Disclosure LibraryPractitioner guidance for every reporting disclosure
Home Disclosure Library IFRS / ISSB IFRS S2 s2-29-c
IFRS S2: Climate-related Disclosures · 2024
Paragraphs 29–c

Physical-risk vulnerability metric

Practical guidance for preparing this disclosure. Use this card to identify datapoints, verify claims and organise supporting evidence. For exact requirements, always refer to the official IFRS source.

Dr Ross Kurinko, Sustainability Reporting Trainer
Reviewed by Dr Ross Kurinko · Sustainability Reporting Trainer LRA educational guidance · Not issued or endorsed by IFRS
To prepare this disclosure
Disclosure focus

This disclosure asks an organisation to explain how exposed its operations are to physical climate risks, using a vulnerability measure that is relevant to the business as a whole. In practice, the report should not just describe isolated examples or a few high-profile sites; it should show how the organisation has assessed vulnerability across the parts of the business that matter most, and what that means for the organisation’s overall risk profile.

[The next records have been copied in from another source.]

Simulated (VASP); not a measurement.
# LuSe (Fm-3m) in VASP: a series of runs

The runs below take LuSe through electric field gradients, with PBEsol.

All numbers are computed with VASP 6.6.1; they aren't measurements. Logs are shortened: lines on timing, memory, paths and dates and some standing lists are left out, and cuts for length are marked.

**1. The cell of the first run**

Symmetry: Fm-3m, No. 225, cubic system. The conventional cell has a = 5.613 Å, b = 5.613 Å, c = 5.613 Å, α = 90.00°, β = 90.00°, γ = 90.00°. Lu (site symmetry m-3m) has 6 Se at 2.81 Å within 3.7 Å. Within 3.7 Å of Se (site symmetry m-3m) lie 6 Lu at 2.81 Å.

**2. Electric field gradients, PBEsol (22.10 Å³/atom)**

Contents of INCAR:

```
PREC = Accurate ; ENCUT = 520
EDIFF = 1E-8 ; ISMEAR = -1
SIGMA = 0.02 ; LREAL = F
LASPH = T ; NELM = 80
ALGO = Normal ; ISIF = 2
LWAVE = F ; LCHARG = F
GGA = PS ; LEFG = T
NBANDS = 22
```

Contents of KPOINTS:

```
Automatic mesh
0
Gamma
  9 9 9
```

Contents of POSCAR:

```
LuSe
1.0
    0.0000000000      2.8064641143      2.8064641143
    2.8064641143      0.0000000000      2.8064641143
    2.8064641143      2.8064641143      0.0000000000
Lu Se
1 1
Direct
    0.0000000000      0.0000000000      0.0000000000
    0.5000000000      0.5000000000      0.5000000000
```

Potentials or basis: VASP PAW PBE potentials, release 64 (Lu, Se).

The practical focus is on breadth and comparability: readers should be able to understand whether the assessment covers only selected locations or extends across operations, assets, and activities that could be affected by climate-related physical events. The aim is to give a clear picture of where vulnerability sits, how widespread it is, and whether the organisation’s exposure is concentrated in a small number of places or spread more widely across the business.

This LRA educational guidance supports disclosure preparation. For the exact requirements, always refer to the official IFRS source.

Before you start

A quick mental checklist before you prepare this disclosure — tick each as you settle it.

Preparation

Key datapoints to prepare

Datapoint What to capture Evidence hint Owner
Acute and chronic split Whether the figure is broken out into short-term and longer-term parts, if that split is being used. Method note or working paper showing the split approach, plus the source schedule used to prepare the figures. Sustainability reporting / risk analytics
Exposure concentration by location How the exposure is grouped by country or region, site or facility, and asset type, using the same grouping basis throughout. Asset register, site list, and geography mapping used to build the concentration view. Risk management / asset management
Underlying hazard basis The hazard measure or classification used as the basis for the reported figure, including the rule used to assign it. Methodology note, hazard taxonomy, and source assessment records showing how the basis was determined. Risk / environmental data
Share of total The portion of the whole that this item represents, calculated against the correct total for the same scope and period. Calculation sheet showing numerator, denominator, and the source total used for the percentage. Finance / sustainability reporting
At-risk assets and activities The monetary value of assets or activities that are exposed or vulnerable, using the same scope and valuation basis as the source records. Asset valuation file, impairment or risk assessment support, and the reconciliation to the ledger or asset register. Finance / risk management
+ Show s2-29-c sub-elements (LRA working checklist)

How to prepare it

1Set the reporting boundary first: decide which parts of the business, sites, assets and activities are in scope for this disclosure, so the same boundary is used across all figures and narrative points.
2Agree the definitions you will use for the items being reported, including how you will identify vulnerable assets or activities, what you will treat as hazard-based, and whether any split between acute and chronic impacts is being applied.
3Gather the supporting records behind each point, including the evidence for any geographic, site-level or asset-class concentrations, plus the source data for the percentage share and the currency amount tied to vulnerable assets or activities.
4Prepare the disclosure outputs in the form needed for filing: the numeric percentage, the monetary amount, the concentration description, the hazard basis, and a clear note on whether an acute/chronic split has been used.
5Record any exclusions, estimation choices, reclassifications or changes in method, and explain why they were made so a reviewer can follow how the final numbers and narrative were built.
6Check the completed disclosure back against the official source material and internal evidence pack to confirm the scope, definitions, figures and wording are aligned before sign-off.
Request the data

Request the site vulnerability data from Operations

Translate the disclosure into an internal business question — then adapt it to your organisation's own language.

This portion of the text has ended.